In three novels made into three movies, Roddy Doyle has brought to life the comic, poignant, resourceful people of a fictitious North Dublin suburb he calls Barrytown. They live so close together, they're almost in one another's pockets, and are chronically short of cash (although there is somehow always money for drink). And they weather life's crises with imagination and resiliency.
"The Van'' is the third of the trilogy, the story of two good buddies whose friendship is almost wrecked by their decision to go into business with an ancient and filthy fast-food truck they find rotting in someone's backyard. It has no engine and is caked with grease ("It's like the inside of a leper''), but as "Bimbo's Burgers,'' it embodies all their hopes.
The friends are Larry (Colm Meaney) and Bimbo (Donal O'Kelly). Meaney has been in all three of the Doyle films; he was the exasperated father of the pregnant teenager in "The Snapper" (1993) and the father of the young bandleader in "The Commitments" (1991), and is under-used as the mad-dog DEA agent in the current "Con Air". He's a large man with a face that exudes goodwill in spite of everything--and the characters he plays usually have a lot of everything to be in spite of. As the film opens, he's locked in unemployment, and consoling Bimbo over a pint of Guinness after Bimbo has been fired at the bakery.
One of the quiet gifts of all the Doyle films (the first directed by Alan Parker, the next two by Stephen Frears) is the richness of Dublin life you can spot in the margins.
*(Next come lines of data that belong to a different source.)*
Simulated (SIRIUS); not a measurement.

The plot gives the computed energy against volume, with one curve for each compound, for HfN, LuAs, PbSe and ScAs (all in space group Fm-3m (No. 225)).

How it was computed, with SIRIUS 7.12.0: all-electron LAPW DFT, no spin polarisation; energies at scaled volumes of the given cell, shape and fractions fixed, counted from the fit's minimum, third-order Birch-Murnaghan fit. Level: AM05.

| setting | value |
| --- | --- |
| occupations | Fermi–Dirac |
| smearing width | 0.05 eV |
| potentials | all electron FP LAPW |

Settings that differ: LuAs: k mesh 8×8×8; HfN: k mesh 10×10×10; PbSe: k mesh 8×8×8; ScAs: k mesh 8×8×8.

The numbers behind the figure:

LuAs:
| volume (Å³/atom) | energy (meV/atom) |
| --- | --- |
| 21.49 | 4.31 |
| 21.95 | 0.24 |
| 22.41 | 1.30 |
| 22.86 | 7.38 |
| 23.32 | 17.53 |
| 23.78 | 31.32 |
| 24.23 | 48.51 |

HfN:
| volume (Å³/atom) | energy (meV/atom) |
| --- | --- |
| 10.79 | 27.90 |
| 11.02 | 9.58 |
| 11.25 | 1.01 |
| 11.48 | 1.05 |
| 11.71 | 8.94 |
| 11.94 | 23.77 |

Consider Larry's homelife. He presides uneasily over a household consisting of a daughter with a baby but no husband, and a son with a sharp tongue ("Who paid for that dinner in front of you, son?'' "The state.'') But there is an underlying happiness in the film, added to by his much-loved wife, Maggie (Ger Ryan), who is taking night school literature classes. The perfect note is struck by a subtle decorating touch: The framed portrait of John Wayne on the kitchen wall. (When the van is finally cleaned up and ready to be moved, it's to the call of "Take 'em to Missouri, men! Yee-haw!'') Another touch: the kitchen "swear jar,'' where a contribution frequently has to be made because of the words which are the cornerstones of Larry's vocabulary.
The movie's action takes place during the summer of 1990, fondly remembered in Dublin because the Irish soccer team made it to the semifinals of the World Cup, defeating England and Romania along the way. Larry and Bimbo and all of their friends gather to watch the matches in pubs, cheering passionately and with utter conviction ("I love Ireland, Maggie!'' a beery Larry cries, kissing his wife).
Their venture into business is inspired when they leave a pub after one match and the usual fast food van, owned by Vietnamese, is gone. (The explanation is matter-of-fact: "They've got to be gone by dark or they'll get bricked by the kids.'') Larry and Bimbo figure to clean up after the cup matches, and down at the beach. And so they do, for a while, despite several problems (a breaded and deep-fried diaper is served to one customer in place of cod, and when another is 10 pence short of the price for a burger, Larry takes a 10-pence bite out of it and hands it to the man).
The movie builds its comic scenes by close observation. Consider, for example, the Christmas dinner sequence, which combines Guinness with "Frosty the Snowman'' and a mute, disapproving mother-in-law, and involves the theft of a candy bar from a child's Christmas basket. Or the scene where the two friends combine golfing and baby-sitting, taking along a snapper (baby) in its rainproof little stroller. Characters in the edges contribute to the overall atmosphere, especially Brendan O'Carroll as Weslie, a little man in a long plaid coat who always seems to know where he can get you a better price.
When I saw "The Van'' for the first time at the Cannes Film Festival in 1996, I felt it was the least of the three films, and I still do, but it was trimmed of about five minutes of footage after Cannes and, seeing it again a year later, I found it quicker and more alive. It is also the most thoughtful, in a way, and the ending has a poignancy and an unresolved quality that is just right: These disorganized lives would not fit into a neat ending.